Friday, April 20, 2018

Paul, the "Vessel of Election"

Parmigianino's rendition of today's reading.
The dramatic road to Damascus story is today's first reading at Mass, but you won't hear Saul (Paul) referred to in the classic words as a "vessel of election." Instead, the lectionary goes with the more prosaic "chosen instrument."

For years, I was all right with that. Our Pauline prayerbook continued to say, "You are a vessel of election, O St Paul the Apostle; preacher of truth to the whole world" and things like that, reflecting the older usage. It was kind of a best of both worlds scenario until this morning when it struck me that a "vessel" is a container. If Paul is "a vessel of election to carry My Name..." that hints that he is filled with the Name, the Person of Jesus. And this vessel does not just transport the Name, the Person of Jesus: it makes him available everywhere. There is a hint here of "Christ in you, the hope of glory" (cf. Col 1:27) that just doesn't come through if Paul is an "instrument."

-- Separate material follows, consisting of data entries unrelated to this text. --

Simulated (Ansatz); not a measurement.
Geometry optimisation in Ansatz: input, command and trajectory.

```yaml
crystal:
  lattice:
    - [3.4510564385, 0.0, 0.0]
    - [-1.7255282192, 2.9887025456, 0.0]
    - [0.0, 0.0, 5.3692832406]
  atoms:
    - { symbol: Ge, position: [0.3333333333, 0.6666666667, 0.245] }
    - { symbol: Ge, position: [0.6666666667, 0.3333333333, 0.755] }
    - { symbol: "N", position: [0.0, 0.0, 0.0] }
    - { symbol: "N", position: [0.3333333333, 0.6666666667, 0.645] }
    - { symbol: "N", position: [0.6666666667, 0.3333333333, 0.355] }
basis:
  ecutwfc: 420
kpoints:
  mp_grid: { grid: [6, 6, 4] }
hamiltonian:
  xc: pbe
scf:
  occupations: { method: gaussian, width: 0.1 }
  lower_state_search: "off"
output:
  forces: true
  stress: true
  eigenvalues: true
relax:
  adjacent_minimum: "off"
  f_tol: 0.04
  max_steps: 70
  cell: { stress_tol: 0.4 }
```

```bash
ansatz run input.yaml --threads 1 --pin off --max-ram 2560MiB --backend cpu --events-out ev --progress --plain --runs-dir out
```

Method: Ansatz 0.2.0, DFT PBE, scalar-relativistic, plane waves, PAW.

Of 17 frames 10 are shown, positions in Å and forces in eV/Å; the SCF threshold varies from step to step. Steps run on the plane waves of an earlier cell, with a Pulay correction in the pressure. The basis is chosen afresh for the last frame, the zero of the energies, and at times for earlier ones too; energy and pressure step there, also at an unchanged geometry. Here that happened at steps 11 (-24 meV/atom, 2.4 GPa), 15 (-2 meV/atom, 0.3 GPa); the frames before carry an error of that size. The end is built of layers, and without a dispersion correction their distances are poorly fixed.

I did a little homework on this, and, yes, it is true that the Greek used in Acts 9 (σκεῦος) is translated in Wiktionary as "vessel, implement." So the "instrument" thing is perfectly legitimate. It just strikes me as reductive and detatched, whereas the word "vessel" offers much richer possibilities, more consistent with a genuinely apostolic spirituality in which the message and the messenger are profoundly united.

By our Baptism, we are more than "instruments" to bring Jesus to the world: we are vessels, to contain him and pour him into the waiting hearts of "Gentiles and Kings and the children of Israel." Just like Paul.

You are a vessel of election, O St Paul the Apostle:
—Preacher of truth to the whole world.